If you ever make it up to these parts, you might like to try a drink called “Lao Lao” It’s a form of rice whiskey made across the river in Laos, aged long enough to go from the copper tubing into the bottle.
It’s among that class of beverages that repels with the first sip, bequiles with the second, and after the third, you’re in love.
If you’re staying in one of the tiny bungalows down by the river, you can take your bottle out onto your rickety wooden deck, settle into a rattan chair, pour yourself an inch of firewater, and watch the Mekong drift by.
If you’ve come during the rainy season,as it is now, the river will be high and muddy. You’ll see green-bean shaped boats passing up and down, belching black smoke from their worn-out motors, As the sun sets to your left, you’ll feel a breeze rise from the river, cooling the last of the sweat under your arms.

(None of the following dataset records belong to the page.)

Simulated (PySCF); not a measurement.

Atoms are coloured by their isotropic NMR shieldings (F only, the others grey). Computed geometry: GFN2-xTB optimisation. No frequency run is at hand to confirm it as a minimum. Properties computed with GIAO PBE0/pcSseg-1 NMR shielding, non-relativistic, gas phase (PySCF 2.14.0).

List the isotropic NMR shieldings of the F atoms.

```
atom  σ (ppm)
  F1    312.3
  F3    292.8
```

When the half-moon rises, you’ll see very few lights come on across the river, because most of Laos is still mired in the Late Stone Age, its six million people locked in serfdom to a brutal Communist regime. But just as darkness falls, and your tongue is numb from the drink, someone flips a switch and a burst of colored lights comes on across the river, followed by American Pop music played at speaker-shattering volume. Maybe you’ve already been told that the Laos are mad for Karaoke, so you pour yourself another inch, kick back, and laugh yourself silly through a long serenade of drunken Laotians pouring out their hearts to the tune of golden oldies. This may last through three more inches from the bottle, preparing you for the grand finale, which is every drunken Lao in that bar garbling the words to Bertte Midler’s “The Rose”
When their last bit of breath is spent, the lights go out as suddenly as they came on – there’s a curfew that is harshly imposed – and then comes the sputtering of motorbikes and the rattle of rusty pickups as the revelers wind their way home.
Again, a quiet settles on the river, and maybe on you as well. By now you’ve probably scuttled your travel plans for the next day. thinking another day by the river is needed. You’ll probably feel a sense of heaviness, less a result of the drink than of the darkness, the silence, and the presence of a primordial river that begins as a trickle in the Himalayas and ends in the South China Sea. That heaviness evokes a desire to do nothing but sit, listen, smell, watch, absorb.
Before you can lapse into somberness, you might swear you’ve heard something down by the river’s bank. You might have heard stories about the immigration problems in the area, about the thousands of Laotians and Burmese who cross the Mekong in the dead of nightt, to disappear into the vast cheap-labor underground the feeds Thailand’s thriving economy.
So you’re leaning, cocking an ear,staring into the darkness, waiting, then yes…. you’re sure you hear them, their rustling in the water, their whispered voices, their footsteps squishing the mud.
Then, once again, silence.
You might find yourself in need of a deep breath, and after you take it, and glance at that bottle of Lao Lao, you’ll be stunned at how little is left. But you can’t forget the sound of those whispers in the dark, so in honor of all the desperate peoples in this world who risk life and limb to get from their Land of Bread and Water to a Land of Milk and Money, you might stand, pour a final drink, raise your glass in a solemn salute to their courage, and wish them all Godspeed.